I am ingesting log files to Loki via Fluentbit, but I found the log lines with same timestamp were not showing in order as they are in the original log files:
I’ll need to run some test tomorrow to see if increment_duplicate_timestamp works or not. But couple of things you could try:
If you expand your logline in the explore view you should be able to see the timestamp in ns. Compare that to all your logs and see if it’s increasing. If not then either increment_duplicate_timestamp didn’t work for you or it’s not configured for some reason.
As you probably read in the config page, increment_duplicate_timestamp is not perfect. But it looks like your logs are from the same container so it probably shouldn’t be an issue. I’ll test tomorrow and let you know what I find.
Try an API call, and see if the timestamp returned is being incremented.

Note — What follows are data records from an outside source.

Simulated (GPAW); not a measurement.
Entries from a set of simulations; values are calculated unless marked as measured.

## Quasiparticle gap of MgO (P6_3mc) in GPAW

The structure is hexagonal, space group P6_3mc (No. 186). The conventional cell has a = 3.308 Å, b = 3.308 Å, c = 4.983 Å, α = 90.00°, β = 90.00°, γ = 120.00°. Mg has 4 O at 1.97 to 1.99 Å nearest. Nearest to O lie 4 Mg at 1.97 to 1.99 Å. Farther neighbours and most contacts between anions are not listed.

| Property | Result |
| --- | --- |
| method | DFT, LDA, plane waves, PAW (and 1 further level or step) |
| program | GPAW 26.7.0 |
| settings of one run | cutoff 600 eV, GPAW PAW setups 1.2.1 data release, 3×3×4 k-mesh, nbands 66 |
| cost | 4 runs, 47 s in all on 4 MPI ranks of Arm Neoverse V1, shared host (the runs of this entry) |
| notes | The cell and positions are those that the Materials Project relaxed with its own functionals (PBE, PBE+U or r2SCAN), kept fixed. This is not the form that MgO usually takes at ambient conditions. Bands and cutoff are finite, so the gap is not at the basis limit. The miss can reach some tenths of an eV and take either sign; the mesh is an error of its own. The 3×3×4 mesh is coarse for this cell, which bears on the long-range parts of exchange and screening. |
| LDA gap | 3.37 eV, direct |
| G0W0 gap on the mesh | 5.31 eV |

I did some testing on the configuration increment_duplicate_timestamp, and I can’t seem to make it work either. I did three tests, all three tests were done with monolithic Loki deployment and with API call.
First test: Loki 2.9.8, increment_duplicate_timestamp set to false.
Second test: Loki 2.9.8, increment_duplicate_timestamp set to true.
Third test: Loki 3.0.0., increment_duplicate_timestamp set to true.
In all three tests the timestamp remains the same for all the logs. I purposely set the timestamp to be 0000 on the last 4 digits (so should be same millisecond), and I did not see any change on timestamp regardless of what increment_duplicate_timestamp was set to.
I will probably look at the code and see what I can find when i have some time, but hopefully someone more knowledgable can chime in.
I should also point out though, that I did not see the problem you are experiencing, meaning when I did my test I sent in 10 log lines for each test, from number 1 to 10. And when querying they did show up in order in Grafana and API call, it’s just that you can’t reverse or change the order from the explore UI because they all had the timestamps, but nevertheless they still showed up in order.
I ran my tests using just API calls. If you are using fluent bit I’d recommend double checking and see if you are using multiple threads. If you are using multiple threads then your logs could arrive out-of-order if you are sending logs to Loki with more than one threads.
BTW what do you mean exactly by “reversed ordered”?
If you send the following lines of logs with the same timestamp:
line1
line2
line3
In Grafana you’ll always see
line3
line2
line1
Is this what you are seeing? If so this is normal, because grafana by default always shows the latest logs first, and because your logs have the same timestamp you can’t reverse the order.
Order - Display results in descending or ascending time order. The default is Descending, showing the newest logs first. Set to Ascending to show the oldest log lines first.
So it is by design, isn’t it?
I am afraid end user might be confused or even misguided by the reversed order from line3 to line1, as the real order is from line1 to line3 in the original logs.
This is what increment_duplicate_timestamp is supposed to fix, but it seems to not work. I don’t know if there is a way to change the default display order from Grafana, I did a quick search and couldn’t find a configuration for it, but I am also not an expert on Grafana.
I think your best bet is to educate users accordingly for now, and consider adding nanoseconds to your logs if your app supports it. Short of that, we’d have to see if a developer can pick up your github issue.
I don’t use LogCLI myself, so never actually noticed it. I usually use API call if I need to poke at Loki outside of Grafana.